Abstract

Ian Watt: The Novel and the Wartime Critic is a rarity among academic monographs in that it can equally be described as a rigorous work of scholarship and a page-turner. Marina MacKay offers a gripping account of Watt’s experience in the Second World War, first as a British officer during the ill-fated Battle for Singapore and then as a Prisoner of War in the notorious labour camps on the Burma–Thailand Railway. While Watt rarely wrote about his imprisonment, and never in reference to his scholarship, MacKay makes a compelling case that the trauma of those years ‘is coded in the whole body of his criticism’ (p. 9). Wartime Critic is part of Oxford University Press’s Mid-Century Studies series which examines major artistic and intellectual movements of the tumultuous decades surrounding the Second World War. The book is part biography of a major literary figure and part biography of an intellectual community forced to reconceive the Humanities in the aftermath of the War. MacKay’s project is to historicise Watt’s scholarship within mid-century discourses on the apparent failure of liberal humanism. She organises her book around Watt’s monumental study The Rise of the Novel (1957), which continues to provoke ‘serious, if exasperated’ engagement from literary historians and scholars of the eighteenth century (p. 17). Yet, MacKay is neither among those who wish to elevate nor demolish Watt’s now-contentious claim that the novel is defined by its ‘narrative realism’ or, indeed, that it can be said to have risen. Rather, she approaches Watt as an intellectual of his time and offers Wartime Critic as a narrative ‘less about the mid-eighteenth century than of the mid-twentieth’ (p. 19).
Each of the first four chapters explores a different aspect of how years spent as a prison labourer helped shape Watt’s critical perspective. Chapter One reconstructs the grim details of the Burma–Thailand Railway. MacKay conveys the deplorable conditions in the Japanese work-camps by way of survivor accounts more detailed than Watt himself wrote and she infers his subjective experience through his later scholarship on Joseph Conrad. ‘Throughout his work’, she writes, Watt always described admiringly Conrad’s conservative faith in the virtues of duty,renunciation, and solidarity, even while acknowledging that in the face of such atrocities as those Conrad had witnessed in the Belgian Congo the famous Conradian ideals of “restraint” and “fidelity” […] constitute only a “meagre moral armament”. (p. 33)

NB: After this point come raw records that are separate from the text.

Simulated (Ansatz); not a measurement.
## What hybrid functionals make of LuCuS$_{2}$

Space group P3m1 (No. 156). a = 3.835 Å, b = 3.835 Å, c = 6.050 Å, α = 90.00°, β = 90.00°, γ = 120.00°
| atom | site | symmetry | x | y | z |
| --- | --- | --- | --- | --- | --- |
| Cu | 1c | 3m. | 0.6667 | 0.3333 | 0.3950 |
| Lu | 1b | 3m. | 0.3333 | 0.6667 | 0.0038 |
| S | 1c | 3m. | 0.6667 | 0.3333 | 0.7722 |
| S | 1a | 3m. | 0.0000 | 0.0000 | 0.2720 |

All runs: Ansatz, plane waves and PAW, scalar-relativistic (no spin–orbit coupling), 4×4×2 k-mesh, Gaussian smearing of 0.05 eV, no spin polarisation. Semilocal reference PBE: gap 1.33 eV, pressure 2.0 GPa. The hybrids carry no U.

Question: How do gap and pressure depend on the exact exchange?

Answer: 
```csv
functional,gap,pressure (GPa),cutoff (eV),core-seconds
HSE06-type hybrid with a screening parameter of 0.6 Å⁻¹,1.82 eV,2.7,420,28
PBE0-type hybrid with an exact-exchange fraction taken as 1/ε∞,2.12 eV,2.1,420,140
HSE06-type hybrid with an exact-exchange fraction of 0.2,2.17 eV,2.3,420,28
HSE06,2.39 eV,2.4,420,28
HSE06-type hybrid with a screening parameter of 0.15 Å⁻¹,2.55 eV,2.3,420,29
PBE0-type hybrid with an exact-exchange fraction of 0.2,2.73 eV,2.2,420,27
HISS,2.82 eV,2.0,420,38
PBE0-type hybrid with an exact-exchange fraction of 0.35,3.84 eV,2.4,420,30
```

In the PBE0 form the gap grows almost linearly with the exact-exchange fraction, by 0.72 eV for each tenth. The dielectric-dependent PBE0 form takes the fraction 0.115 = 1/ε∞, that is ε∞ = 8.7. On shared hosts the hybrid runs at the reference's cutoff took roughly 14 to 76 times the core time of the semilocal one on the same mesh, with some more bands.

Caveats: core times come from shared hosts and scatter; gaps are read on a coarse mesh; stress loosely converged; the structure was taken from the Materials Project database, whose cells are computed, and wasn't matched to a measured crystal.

In his section on Robinson Crusoe (1719) and Moll Flanders (1722), Watt argues that the novel shaped, and was shaped by, a rising ethos of individualism. According to MacKay, Watt’s emphasis on individual experience often gives the impression of him as a ‘literary-historical spokesman for a Whiggish, Bildungsroman-like narrative of the progressive enfranchisement of the modern individual’ (p. 61). To the contrary, she notes, Watt saw this individualist turn as ‘something much more frightening in its capacity to uproot and isolate people, setting them against one another as competitors and rivals’ (p. 61). Here, MacKay offers a highly original, and convincing, reading of Watt’s chapter, arguing that it aligns Crusoe, and especially Flanders, with the surprisingly sympathetic figure of the prison-camp entrepreneur. Defoe’s protagonists are not champions of an indifferent, individualistic, paradigm; they win our sympathy by thriving in spite of it. Chapter Three addresses Watt’s disparaging treatment of Pamela (1740), which he takes as an early instance of the mass media repackaging personal fantasy as marketable ‘pseudo-realism’ (p. 100), as he termed it. Reading his treatment of Richardson alongside his damning critique of The Bridge on the River Kwai (1957), MacKay argues that his problems with Pamela are less about the courtship novel per se than the crass culture industry it exemplified. In spite of his misgivings about Richardson, however, MacKay detects an affinity with the imprisoned Clarissa (1748) and a more nuanced understanding of selfhood in the novel than is generally acknowledged. The last chapter in this section offers a solution to the seemingly incongruous inclusion of Fielding in a book about narrative realism. MacKay contends that the ‘realism of assessment’ Watt identifies in Fielding is significant for representing the ‘social and moral consensus over the individualistic and interior perspectives of Defoe and Richardson’ (p. 122). She reads this section alongside the prison-camp writing of Watt’s contemporaries, asserting he saw Fielding as an advocate for a disciplined civic order, which could serve as a bulwark against the kind of chaos that culminated in the War.
The last section turns to the state, and stakes, of literary scholarship in the post-war era. This was a time that English departments may look back on with nostalgia for the cultural prestige they once held. Even then, however, there was a sense that traditional criticism, with its emphasis on descriptive accuracy about ‘serious’ texts, was losing ground to abstract theorising about universal structures. Watt was appalled by structuralist and post-structuralist modes, which he regarded ‘as verbal abstraction in the service of mystification’ (p. 152). Chapter Five steps back from Watt’s labour-camp experience and places him in a movement of writers concerned about the potentially fascist implications of abstruse prose. This is the chapter least likely to encounter the objection that the book draws too strong a connection between Watt’s prison-camp experience and his theory of the novel. MacKay is careful not to overstate the relationship, but the nature of her biography cannot help but imply causation. Despite this potential quibble, Wartime Critic remains a first-rate work of scholarship on an inherently fascinating life and period of intellectual history. The book’s greatest strength is its fresh approach to a canonical and often embattled text. MacKay reminds us that Rise of the Novel is no less a product of its historical moment than are the eighteenth-century texts that it historicises. In so doing, she encourages a renewed understanding of Watt’s theoretical approach and revitalises a brilliant work that genre scholarship often relegates to the role of foil.